Puppet is a configuration management tool for Unix-like and Microsoft Windows systems – which is basically provisioning automation i.e. the steps you want to preform on your freshly spawned virtual machine. Puppet uses declarative language for specification, and these configuration declaration files are termed as “Puppet manifests”. Puppet treats anything configurable as a “resource” i.e. file, service, package, user, cron, etc. The Puppet manifest is about describing the resources and their required states. Puppet gets the dynamic data (i.e. OS dependent) using Facter utility, for example Apache web server package is named ‘apache2’ in Ubunut, and ‘httpd’ for CentOS systems, Puppet allows variables in manifest (.pp file) to get such info on the fly, and set the right installation command.

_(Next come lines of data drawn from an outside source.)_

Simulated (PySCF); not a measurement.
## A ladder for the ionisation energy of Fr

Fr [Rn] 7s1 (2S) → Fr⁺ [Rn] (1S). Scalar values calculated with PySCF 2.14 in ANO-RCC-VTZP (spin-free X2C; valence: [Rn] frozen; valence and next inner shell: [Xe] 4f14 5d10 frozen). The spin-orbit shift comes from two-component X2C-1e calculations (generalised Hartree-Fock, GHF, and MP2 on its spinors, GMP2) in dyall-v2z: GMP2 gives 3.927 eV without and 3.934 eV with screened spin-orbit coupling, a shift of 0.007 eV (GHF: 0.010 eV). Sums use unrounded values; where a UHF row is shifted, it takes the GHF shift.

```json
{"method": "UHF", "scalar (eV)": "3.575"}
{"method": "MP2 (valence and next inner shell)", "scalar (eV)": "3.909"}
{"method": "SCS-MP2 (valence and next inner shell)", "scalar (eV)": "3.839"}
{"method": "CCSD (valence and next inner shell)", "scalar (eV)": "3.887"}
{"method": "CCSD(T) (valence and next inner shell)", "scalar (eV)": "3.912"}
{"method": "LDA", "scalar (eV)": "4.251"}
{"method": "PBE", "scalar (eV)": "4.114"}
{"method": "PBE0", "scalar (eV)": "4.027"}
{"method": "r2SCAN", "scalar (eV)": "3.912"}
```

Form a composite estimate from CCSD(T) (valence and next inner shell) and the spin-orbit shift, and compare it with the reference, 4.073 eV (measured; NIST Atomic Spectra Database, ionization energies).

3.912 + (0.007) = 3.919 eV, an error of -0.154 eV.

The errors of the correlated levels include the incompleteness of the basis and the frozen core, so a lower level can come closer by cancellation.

For various cluster or distributed application setups it’s an explicit requirement to have date and timezone (TZ) on each node synced. The difference in date or TZ may result in serious issues, for example in case of Puppet Master/Agent setup it’s a must requirement to have the data and TZ synced across all the nodes, if not, Puppet master server being the certificate authority may issue agent certificate from the distant past or future, which other nodes will treat as expire.
For syncing data and timezone across all the nodes, for whatever reason the tool at hand is ntpd.
The Network Time Protocol daemon (ntpd) is an operating system program that maintains the system time in synchronization with time servers using the Network Time Protocol (NTP).